Cline wasn’t the first female superstar but she may very well have been the first to be treated with the respect afforded a male star. Before Cline demanded big paydays, top billing, and creative input—if not quite creative control—on her albums, female country singers were accustomed to being treated like second-class citizens. They were often given condescending stage introductions like, “Here’s a little filly whose husband very generously let her do her chores early so she could sing a number for you before she has to race back home and put the little ones to bed.” But when Cline toured with Johnny Cash in 1962, playing venues like The Hollywood Bowl, he introduced her with the words “the one and only Patsy Cline.”

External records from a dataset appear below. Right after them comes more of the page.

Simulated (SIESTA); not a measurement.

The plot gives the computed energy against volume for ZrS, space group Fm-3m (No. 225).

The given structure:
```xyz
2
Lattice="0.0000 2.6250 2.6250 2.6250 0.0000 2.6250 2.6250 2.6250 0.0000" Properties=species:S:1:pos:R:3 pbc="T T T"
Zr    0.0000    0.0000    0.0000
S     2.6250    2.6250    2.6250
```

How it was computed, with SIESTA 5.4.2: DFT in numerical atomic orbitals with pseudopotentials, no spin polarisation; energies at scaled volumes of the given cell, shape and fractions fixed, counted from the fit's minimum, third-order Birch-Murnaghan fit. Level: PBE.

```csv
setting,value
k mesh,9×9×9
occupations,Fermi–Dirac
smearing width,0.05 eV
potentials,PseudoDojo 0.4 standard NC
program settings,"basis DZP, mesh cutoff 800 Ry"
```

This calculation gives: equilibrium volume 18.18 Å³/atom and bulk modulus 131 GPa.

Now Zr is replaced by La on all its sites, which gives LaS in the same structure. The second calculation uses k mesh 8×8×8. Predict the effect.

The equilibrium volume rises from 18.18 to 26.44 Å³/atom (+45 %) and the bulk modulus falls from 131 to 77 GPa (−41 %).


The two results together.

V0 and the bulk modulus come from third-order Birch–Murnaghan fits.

Cline took country places it had never been before, but she shares the modest, hardscrabble roots of so many of her peers. She dropped out of high school and got married at 21 to a much older man who resented her success. Yet Cline had the kind of voice and talent that could not be ignored, and in 1955 she signed to Four Star Records. The singer’s ascent to glory kicked off when she sang “Walkin’ After Midnight” on Arthur Godfrey’s Talent Scouts, a popular television talent show. Cline was used to performing in homemade cowgirl Western wear her mother made her, but for her big national television appearance she sported a cocktail dress that sent an unmistakable signal that she wasn’t about to be hemmed in by the confines of country.
On “Walkin’ After Midnight,” Cline follows the old dictum to sing a happy song sad and a sad song happy. There isn’t a lot of levity to lyrics about a woman searching desperately for a lost love in pools of mocking moonlight, but Cline delivers sorrowful lyrics about spotting a “weeping willow crying on his pillow” with a light, bemused touch. Here and elsewhere, Cline finds a paradoxical strength in conceding weakness: She’ll ache and brood and bleed but she will survive. In her music, Cline always survives. In life, she became country’s preeminent female martyr.
As The Simpsons taught us, there’s nothing funny about a clown getting hit in the face with a pie. No, in order for the gag to work, the pie has to humiliate someone with real gravitas and dignity—think a pre-corruption Sideshow Bob. On a similar note, “Crazy” and “I Fall To Pieces,” two of Cline’s signature songs, derive their awesome visceral power not from Cline’s weakness but from her strength, from listening to a singer in total control of her gifts sing about losing control, of giving in to sadness and despair and hopelessness.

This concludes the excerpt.